FROM ROCKINGHAM CIRCUIT COURT. From the cases of Delapole v. Delapole, 17 Ves. 150, Bewick v. Whitfield, 3 P. Wms. 267, Tooker v. Annesley, 5 Sim. 235, Hussey v. Hussey, 5 Madd. 44, cited in Tooker v. Annesley, and Waldo v. Waldo, 7 Sim. 261, I infer that it is an ordinary exercise of the powers of a court of chancery to order timber trees to be cut. The vice-chancellor, Sir LAUNCELOT SHADWELL, in Tooker v. Annesley, said, — "I apprehend that the principle upon which the court acts in directing timber to be cut, in cases like the present, is not the personal benefit of the parties, but the benefit of the estate itself — the inheritance."
In this country, where it so often occurs that it is necessary to cut off the wood and timber in order to make the land fit for cultivation, it may be that the inquiry before the master would take a somewhat wider range than in the English practice. In Chase v. Hazelton, 7 N.H. 171, it was held that clearing land, which the jury finds to be bad husbandry, is waste; from which I infer that by the law of New Hampshire the clearing of land may be necessary as a part of good husbandry, and for the benefit of the inheritance.

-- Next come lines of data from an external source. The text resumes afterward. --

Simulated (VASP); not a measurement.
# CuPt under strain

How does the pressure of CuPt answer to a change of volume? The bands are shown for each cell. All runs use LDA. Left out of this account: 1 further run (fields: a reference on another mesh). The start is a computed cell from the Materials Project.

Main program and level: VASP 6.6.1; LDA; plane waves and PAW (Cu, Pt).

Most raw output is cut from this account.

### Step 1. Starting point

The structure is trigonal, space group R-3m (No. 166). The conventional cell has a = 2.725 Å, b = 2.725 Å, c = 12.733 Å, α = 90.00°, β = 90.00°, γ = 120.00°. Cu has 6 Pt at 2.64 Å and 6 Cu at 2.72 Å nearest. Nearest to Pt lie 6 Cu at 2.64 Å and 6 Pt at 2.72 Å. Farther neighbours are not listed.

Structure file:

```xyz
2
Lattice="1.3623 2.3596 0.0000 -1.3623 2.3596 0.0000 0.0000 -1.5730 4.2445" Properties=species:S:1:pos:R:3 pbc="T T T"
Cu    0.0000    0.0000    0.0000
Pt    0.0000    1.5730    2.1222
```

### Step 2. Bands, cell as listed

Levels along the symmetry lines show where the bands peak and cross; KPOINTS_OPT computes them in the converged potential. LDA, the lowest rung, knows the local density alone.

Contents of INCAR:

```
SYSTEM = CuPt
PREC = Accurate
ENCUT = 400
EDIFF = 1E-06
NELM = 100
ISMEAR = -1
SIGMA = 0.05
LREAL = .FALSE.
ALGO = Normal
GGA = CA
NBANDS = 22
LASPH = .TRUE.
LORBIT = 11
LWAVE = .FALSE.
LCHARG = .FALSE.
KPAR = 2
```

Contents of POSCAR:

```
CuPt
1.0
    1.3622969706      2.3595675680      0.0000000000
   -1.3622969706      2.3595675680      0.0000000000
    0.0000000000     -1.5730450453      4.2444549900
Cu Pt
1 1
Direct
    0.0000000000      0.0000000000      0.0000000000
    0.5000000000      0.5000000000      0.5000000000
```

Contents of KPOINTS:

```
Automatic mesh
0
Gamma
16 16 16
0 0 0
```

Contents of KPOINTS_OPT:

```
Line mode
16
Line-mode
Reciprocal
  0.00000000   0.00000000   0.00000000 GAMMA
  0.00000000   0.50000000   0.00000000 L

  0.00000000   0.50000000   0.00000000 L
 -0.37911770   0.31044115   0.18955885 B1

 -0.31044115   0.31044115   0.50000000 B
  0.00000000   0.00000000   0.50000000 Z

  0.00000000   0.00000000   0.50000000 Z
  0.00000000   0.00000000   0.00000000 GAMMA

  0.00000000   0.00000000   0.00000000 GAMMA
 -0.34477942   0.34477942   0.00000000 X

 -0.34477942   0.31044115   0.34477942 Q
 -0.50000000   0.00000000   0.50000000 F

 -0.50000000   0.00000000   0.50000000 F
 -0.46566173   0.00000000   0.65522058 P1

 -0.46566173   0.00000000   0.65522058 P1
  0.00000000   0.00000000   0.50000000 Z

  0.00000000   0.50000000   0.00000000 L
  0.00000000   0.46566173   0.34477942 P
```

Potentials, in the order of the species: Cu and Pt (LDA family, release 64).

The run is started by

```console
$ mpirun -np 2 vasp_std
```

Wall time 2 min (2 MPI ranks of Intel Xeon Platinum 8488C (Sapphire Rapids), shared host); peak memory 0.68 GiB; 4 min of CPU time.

The matter should be referred to a master to report whether any of the trees, either from their situation in regard to other trees, or from their being decayed, ought, for the benefit of the estate, to be cut. I think, also, that it would be within the spirit of the cases to extend the inquiry in this country to the point, whether, for the sake of fitting the land for cultivation, the benefit of the estate requires it to be cut.
If it should turn out that, on the report of the master, there should be all order by which and of the land should be cleared or any of the timber sold, it will then be time enough to consider what shall be done with the money obtained from the sale.
LADD, J., and FOSTER, C. J., C. C., concurred.